Winter tracks and trees

By Leslie Spencer, VMN Lower Winooski participant 2024

An Immense World

Lately, I’ve been reading An Immense World by Ed Yong. It’s been a refreshing antidote to doomscrolling about whatever he-who-shall-not-be-named is up to today. Every page of his book draws you deeper into mesmerizing stories about non-human perception, revealing how astonishingly diverse sensory experiences can be across the animal kingdom.

We humans rely on five senses—sight, hearing, smell, taste, and touch—to navigate the world. These senses shape where we feel safe, how we determine what’s edible, and more. We just never really think about it that way. Yong challenges us to step outside of our sensory bubble to imagine the world through the experiences of other creatures.

Did you know that butterflies taste with their feet? That mallard ducks have a 360-degree field of vision? That catfish are essentially swimming tongues with taste receptors all over their bodies? Or that flowers reveal hidden patterns visible to bees but invisible to us?

Page after page, Yong illustrates how each animal has its own sensory world—its umwelt (or umwelten, plural)—often existing beyond our human comprehension.

Tuning into the umwelten around me today

One of Yong’s key points is that animals aren’t deficient for lacking senses we have—they’ve simply evolved to perceive the world in ways that meet their own unique needs. Take bees, for example: they can’t see red the way we do, but they can see ultraviolet light. For bees, this reveals unique patterns on flower petals, invisible to us, that guide them to nectar, which is sugar that provides them with the energy to fly.

Today, I had the chance to tune into the umwelten of the creatures I share the city of Burlington with. As part of the Vermont Master Naturalist program, I joined Alicia Daniel and Sophie Mazowita for a winter field day focused on wildlife tracking and tree identification.

We couldn’t have asked for better conditions. A few inches of fresh powder fell overnight, with the snow tapering off just before sunrise. Around 10am, under a gorgeous bluebird sky, Burlington was shimmering as bits of snow gently blew loose from the treetops. We set out into the woods at Leddy Park, and later Ethan Allen Homestead, eager to see which creatures had left tracks for us to find in the fresh snow over the past few hours.

Never write off a squirrel

About twenty feet from our morning rendezvous point, we stumbled upon our first set of tracks. (Pro tip: don’t join a group of curious naturalists if you’re hoping to cover a lot of ground quickly…)

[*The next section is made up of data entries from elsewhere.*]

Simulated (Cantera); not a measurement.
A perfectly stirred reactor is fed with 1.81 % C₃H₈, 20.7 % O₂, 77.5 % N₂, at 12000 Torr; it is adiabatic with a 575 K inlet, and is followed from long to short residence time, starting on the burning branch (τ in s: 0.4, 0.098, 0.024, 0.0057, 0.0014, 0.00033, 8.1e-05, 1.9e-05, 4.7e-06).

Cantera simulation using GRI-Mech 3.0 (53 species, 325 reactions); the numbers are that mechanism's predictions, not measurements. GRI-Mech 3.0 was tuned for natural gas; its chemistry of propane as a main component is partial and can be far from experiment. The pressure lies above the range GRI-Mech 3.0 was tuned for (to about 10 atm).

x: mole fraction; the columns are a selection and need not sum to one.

Sophie encouraged us to start by observing the tracks—taking note of their size, shape, and orientation—before interpreting them: What direction was the animal moving? Which species could it be? She explained how cultivating sharp observation skills and staying open-minded is crucial to decoding animal tracks in the snow.

These particular tracks revealed a bounding (i.e., leaping) pattern, with two telltale pairs of prints (the front and hind feet). The size of the prints and the trails connecting tree to tree pointed us to an eastern gray squirrel, bounding through the fresh snow in the past few hours.

Sophie Mazowita pointing out fresh tracks from an eastern gray squirrel.

We learned how slight differences could tell different stories: smaller but similar tracks would belong to a red squirrel, while a subtle shift in the orientation of the feet might signal prints of a flying squirrel.


Tracking isn’t just about footprints. Animals leave all kinds of signs of their movements if we tune into their umwelt, not ours. Sophie showed us “squirrel stripes” on the base of some trees—spots where squirrels chew on the bark and rub their cheek glands, leaving scent messages for each other. It’s like the “coffee shop bulletin board” for squirrels, Sophie said.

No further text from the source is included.